Will the new KLDivergence prim help you here?

danielhanchen commented 5 years ago

Oh so in the naive kernel I already incrementally updated the KLD loss. I just didn't put it in the Barnes Hut version yet. But I'll check the new prim out.

Most likely I'll continue using the naive TSNE version since no repeat calculations are made, and just P*log(P/Q) is used. Ie I have P, Q but they're not in a vector, but discarded during the algorithm. So I need an incremental version.

teju85 commented 5 years ago

What do you mean by incremental KLD version?

danielhanchen commented 5 years ago

@teju85 So the KL prim is KL_Prim(P, Q) and KL = sum(P * log(P / Q)) is done.

In TSNE, P and Q are not formed explicity as a vector, they're formed on the go. Hence the KL divergence im using will incrementally add to KL.

teju85 commented 5 years ago

got it. Makes sense now. Thanks @danielhanchen for explaining.

minor point: you can reduce a couple of lines of code in yours if you decide to use the KLDOp defined here

danielhanchen commented 5 years ago

Yep soz for the delay! I'll defs use that :)

drobison00 commented 4 years ago

@danielhanchen Do you know the current state of this work?

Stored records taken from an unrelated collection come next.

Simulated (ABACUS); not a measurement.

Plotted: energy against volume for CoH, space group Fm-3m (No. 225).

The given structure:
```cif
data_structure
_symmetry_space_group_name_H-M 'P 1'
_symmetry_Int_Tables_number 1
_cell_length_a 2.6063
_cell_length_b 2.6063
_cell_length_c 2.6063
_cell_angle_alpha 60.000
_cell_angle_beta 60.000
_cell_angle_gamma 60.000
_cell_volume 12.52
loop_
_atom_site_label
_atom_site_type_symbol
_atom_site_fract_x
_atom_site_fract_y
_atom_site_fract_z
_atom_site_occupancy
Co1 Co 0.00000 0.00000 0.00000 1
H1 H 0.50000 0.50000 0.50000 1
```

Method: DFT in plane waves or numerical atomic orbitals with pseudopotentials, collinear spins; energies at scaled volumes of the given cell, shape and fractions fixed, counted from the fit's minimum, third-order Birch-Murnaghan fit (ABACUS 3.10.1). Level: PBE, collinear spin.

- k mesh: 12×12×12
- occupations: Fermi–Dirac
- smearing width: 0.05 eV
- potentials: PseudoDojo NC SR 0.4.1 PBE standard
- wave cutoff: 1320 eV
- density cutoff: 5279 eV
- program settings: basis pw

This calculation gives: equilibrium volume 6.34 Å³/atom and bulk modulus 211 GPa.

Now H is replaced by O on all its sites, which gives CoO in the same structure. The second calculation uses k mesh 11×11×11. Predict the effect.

danielhanchen commented 4 years ago

@drobison00 I haven't been able to get around to this sadly. I did however in https://github.com/danielhanchen/tsne/blob/master/TSNE%20Extended%20Notebook.ipynb, specify some equations which might be helpful.

The main aim is to find the sum for KL for each point, which can be done inside the attractive forces kernel. So, some manipulation of formulas will have to be done in order to get sum KL_ij.